As I've been working more with Kafka, I've realized that a large amount of the pain is related to the deserialization of data. So increasing our understanding of this piece of Kafka programming is a good use of time.

In this article we're going to explore a single question—how does an Avro-formatted message go from being stored in a topic to a strongly typed object in a consumer application?

You've got a new message

Our consumer application polls the Kafka cluster to see if there's any new messages. Once there is, the binary data of the message is delivered over TCP to the consumer application.

The message has a schema id as the first 4 bytes (that would be an Int) of the message's payload. The KafkaAvroDeserializer gets that id, and goes to the schema registry to get the corresponding schema.

Through that id, we now have the writer's schema.

{
  "type": "record",
  "name": "Cup",
  "fields": [
    {
      "name": "a",
      "type": "long"
    },
    {
      "name": "b",
      "type": "string"
    }
  ]
}

You must have the writer's schema

An interesting fact about Avro is that in order to deserialize data, you must have the writer's schema at read-time. This is because in Avro's binary format, the message doesn't contain field names or separators. e.g.

{
  "type": "record",
  "name": "Cup",
  "fields": [
    {
      "name": "a",
      "type": "long"
    },
    {
      "name": "b",
      "type": "string"
    }
  ]
}
The writer's schema
Cup(a=27, b="foo")
A example message
36 06 66 6f 6f

// in non-hex:
27  3  f  o  o
The binary encoding of that message. 3 is the length of the string.

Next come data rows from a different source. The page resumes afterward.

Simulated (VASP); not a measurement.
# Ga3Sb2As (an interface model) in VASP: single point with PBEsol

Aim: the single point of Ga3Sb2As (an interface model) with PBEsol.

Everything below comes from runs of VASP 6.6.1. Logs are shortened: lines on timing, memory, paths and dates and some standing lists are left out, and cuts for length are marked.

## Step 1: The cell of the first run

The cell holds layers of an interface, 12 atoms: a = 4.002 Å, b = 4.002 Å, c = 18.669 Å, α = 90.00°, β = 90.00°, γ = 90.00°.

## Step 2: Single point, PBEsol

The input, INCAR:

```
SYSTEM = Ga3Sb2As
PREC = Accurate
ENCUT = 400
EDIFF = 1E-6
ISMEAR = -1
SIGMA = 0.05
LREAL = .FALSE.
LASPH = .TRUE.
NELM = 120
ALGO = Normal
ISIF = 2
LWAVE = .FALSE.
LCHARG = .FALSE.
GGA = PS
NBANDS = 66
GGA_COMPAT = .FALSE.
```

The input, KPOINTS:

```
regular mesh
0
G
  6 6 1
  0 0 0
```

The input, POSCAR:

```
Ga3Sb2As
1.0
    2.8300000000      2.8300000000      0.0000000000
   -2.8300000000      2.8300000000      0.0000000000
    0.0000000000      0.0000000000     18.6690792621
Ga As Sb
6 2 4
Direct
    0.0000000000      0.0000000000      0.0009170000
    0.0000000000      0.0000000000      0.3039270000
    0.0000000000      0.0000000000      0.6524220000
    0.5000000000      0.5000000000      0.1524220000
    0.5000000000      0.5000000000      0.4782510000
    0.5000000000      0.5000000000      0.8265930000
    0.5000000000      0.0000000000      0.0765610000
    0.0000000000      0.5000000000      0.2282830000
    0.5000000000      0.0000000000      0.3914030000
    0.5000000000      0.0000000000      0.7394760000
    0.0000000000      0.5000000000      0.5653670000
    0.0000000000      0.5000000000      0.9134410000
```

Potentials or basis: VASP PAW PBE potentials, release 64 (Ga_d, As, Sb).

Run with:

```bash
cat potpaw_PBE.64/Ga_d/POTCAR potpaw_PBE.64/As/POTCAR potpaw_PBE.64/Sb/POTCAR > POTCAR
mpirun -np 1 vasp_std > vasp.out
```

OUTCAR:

Notice how there's no field names or separators. That's part of what makes Avro fast and compact—but it also makes it impossible to read the message without the schema it was produced with. So remember:

Avro requires the writer's schema at deserialization time.

Back to landing the message

Once the KafkaAvroDeserializer has the writer's schema and the binary data of the message, how does it deserialize it?

At this point, things differ depending on how we've configured our application. We have a choice of deserialization target—do we want the message to end up as a Java object generated from an Avro schema file (the SpecificRecord approach), or into a GenericRecord (essentially an untyped map).

GenericRecord Approach

At this step, Avro's DatumReader recursively (depth-first!) works through the binary data that represents the message, using the format of the schema.

When it gets to a leaf node, it reads the data using the Avro type stated in the schema and converts it to an in-memory representation.

When you access the data from the GenericRecord, you'll get an Object. The types in this case are only used for deserializing the data.

When we take this approach, it's common to have one more deserialization step from GenericRecord to a POJO—but this is outside of the realm of Kafka and Avro.

SpecificRecord Approach

When we've specified SpecificRecord as the deserialization target, we create a DatumReader with two schemas—the writer's schema and the reader's schema.

This time when it reads the data it goes through Avro's schema resolution to resolve the data to the final object—one that's consistent with the reader's schema, and strongly typed.

Avro Schema Resolution?

There's a detailed section about this in the Avro specification. The gist of it is that the writer's and reader's schemas can only be different in allowable ways. Some examples would be:

  • The writer's schema contains a field not in the reader's schema — that's fine, it's ignored.
  • The reader's schema contains a field not in the writer's schema, and the reader's schema specifies a default value — that's fine, we'll set the default value for that field.

An example of something not allowed would be the reader's schema containing a field not in the writer's schema, and with no default value. Then you'll get a DeserializationException.

Let's review our diagram so far.

Which approach should I take—GenericRecord or SpecificRecord?

As we mentioned earlier, GenericRecord is like an untyped map. I like to think of JavaScript object. SpecificRecord is a class generated from a build task—using an Avro schema file stored with the repo.

The benefit of the SpecificRecord approach is that the landing target for the message is a strongly typed POJO right out of the gate. This doesn't necessarily mean that it is generated from the writer's schema, just one that is compatible with the writer's schema. The nice part about this approach is you get Avro's schema resolution to work for you.

For me personally, I strongly dislike the idea of using generated classes and of keeping schema files locally in a repo. I don't think it's too much work to have a second deserialization step from a GenericRecord to a POJO. Furthermore, this extra deserialization step can give you a chance to rectify any types you are uncomfortable with, in ways that Avro's schema resolution couldn't handle.

The con of this approach is that you have to make sure your implicit reader's schema (contained in the POJO your deserializing to) is still compatible with the message. You can't let the explicit writer's schema (stored in the schema registry) and your business logic class diverge in incompatible ways. Schema evolution is a real challenge no matter what approach we take.

Touchdown

Once we've deserialized the message to an in-memory object, we're done with one of the most painful parts of developing a Kafka consumer application. From here we can do any the cool things that Kafka gives us the power to do.